Martin, I found this article that might be of interest...
https://developer.twitter.com/en/docs/b ... characters
Counting Characters
General Concepts
The “café” issue mentioned above raises the question of how you count the characters in the Tweet string “café”. To the human eye the length is clearly four characters. Depending on how the data is represented this could be either five or six UTF-8 bytes. Twitter does not want to penalize a user for the fact we use UTF-8 or for the fact that the API client in question used the longer representation. Therefore, Twitter does count “café” as four characters no matter which representation is sent.

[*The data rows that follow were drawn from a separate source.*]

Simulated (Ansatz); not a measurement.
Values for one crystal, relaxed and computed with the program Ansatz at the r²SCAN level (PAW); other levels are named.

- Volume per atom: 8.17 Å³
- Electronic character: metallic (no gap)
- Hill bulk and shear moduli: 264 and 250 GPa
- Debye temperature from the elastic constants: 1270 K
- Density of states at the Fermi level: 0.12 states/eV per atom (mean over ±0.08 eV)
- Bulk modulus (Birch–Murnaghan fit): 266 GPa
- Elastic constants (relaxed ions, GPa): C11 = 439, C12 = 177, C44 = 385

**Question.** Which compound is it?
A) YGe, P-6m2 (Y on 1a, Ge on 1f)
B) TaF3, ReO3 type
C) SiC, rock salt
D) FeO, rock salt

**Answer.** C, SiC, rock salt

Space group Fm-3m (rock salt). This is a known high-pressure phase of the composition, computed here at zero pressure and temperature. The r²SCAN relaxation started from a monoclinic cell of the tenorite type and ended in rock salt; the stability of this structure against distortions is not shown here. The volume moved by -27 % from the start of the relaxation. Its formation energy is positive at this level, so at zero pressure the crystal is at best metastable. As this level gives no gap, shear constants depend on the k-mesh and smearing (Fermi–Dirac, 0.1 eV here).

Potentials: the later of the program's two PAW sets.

Nearly all user input methods automatically convert the longer combining mark version into the composed version but the Twitter API cannot count on that. Even if we did ignore that the byte length of the “é” character is two bytes rather than the one you would expect. Below there is some more specific information on how to get that information out of Ruby/Rails but for now I’ll cover the general concepts that should be available in any language.
The Unicode Standard covers much more that a listing of characters with numbers associated. Unicode does provide such a list of “codepoints” (`more info <
http://www.unicode.org/charts/>`__), which is the U+XXXX notation you sometimes see. The Unicode Standard also provides several different ways to encode those codepoints (UTF-8 and UTF-16 are examples, but there are others). The Unicode standard also provides some detailed information on how to deal with character issues such as Sorting, Regular Expressions and of importance to this issue, Normalization.
Combining Diacritical Marks - A Prelude to Normalization
So, back in the café, the issue of multiple byte sequences having the same on-screen representation was breezed right by. There is an entire section of the Unicode tables devoted to the “Combining Diacritical Marks” (see that Unicode “block” here). These are not stand-alone characters but instead the additional “diacritical marks” used in addition to other base characters in many languages. For example the ¨ over the ü, common to German; or the ˜ over the ñ in Spanish. There are a great many combinations needed to cover all languages in the world so Unicode provides some simple building blocks, the Combining Diacritical Marks.
For the most common characters (like é, ü and company) there is also a character just for the combination. The reasons for that are mostly historical but since they exist it’s something we’ll always need to be aware of. This historical oddity is the exact reason for the two “café” representations. If you look back at the representations you’ll see one uses 0x65 0xCC 0x81, where 0x65 is simply the letter “e” and >0xCC 0x81 is the Combining Diacritical Mark for ´. Since there are multiple ways to represent the same thing using Unicode the Unicode Standard provides information on how to normalize the multiple different representations.
Unicode Normalization
The Unicode Standard provides information on several different kinds of normalization, Canonical and Compatibility. There is a full description of the different options in the Unicode Standard Annex #15, the report on normalization. The normalization report is 32 pages and covers the issue in great detail. Reproducing the entire report here would be of very little use so instead we’ll focus on what normalization Twitter is using.
Twitter counts the length of a Tweet using the Normalization Form C (NFC) version of the text. This type of normalization favors the use of a fully combined character (0xC3 0xA9 from the café example) over the long-form version (0x65 0xCC 0x81). Twitter also counts the number of codepoints in the text rather than UTF-8 bytes. The 0xC3 0xA9 from the café example is one codepoint (U+00E9) that is encoded as two bytes in UTF-8, whereas 0x65 0xCC 0x81 is two codepoints encoded as three bytes.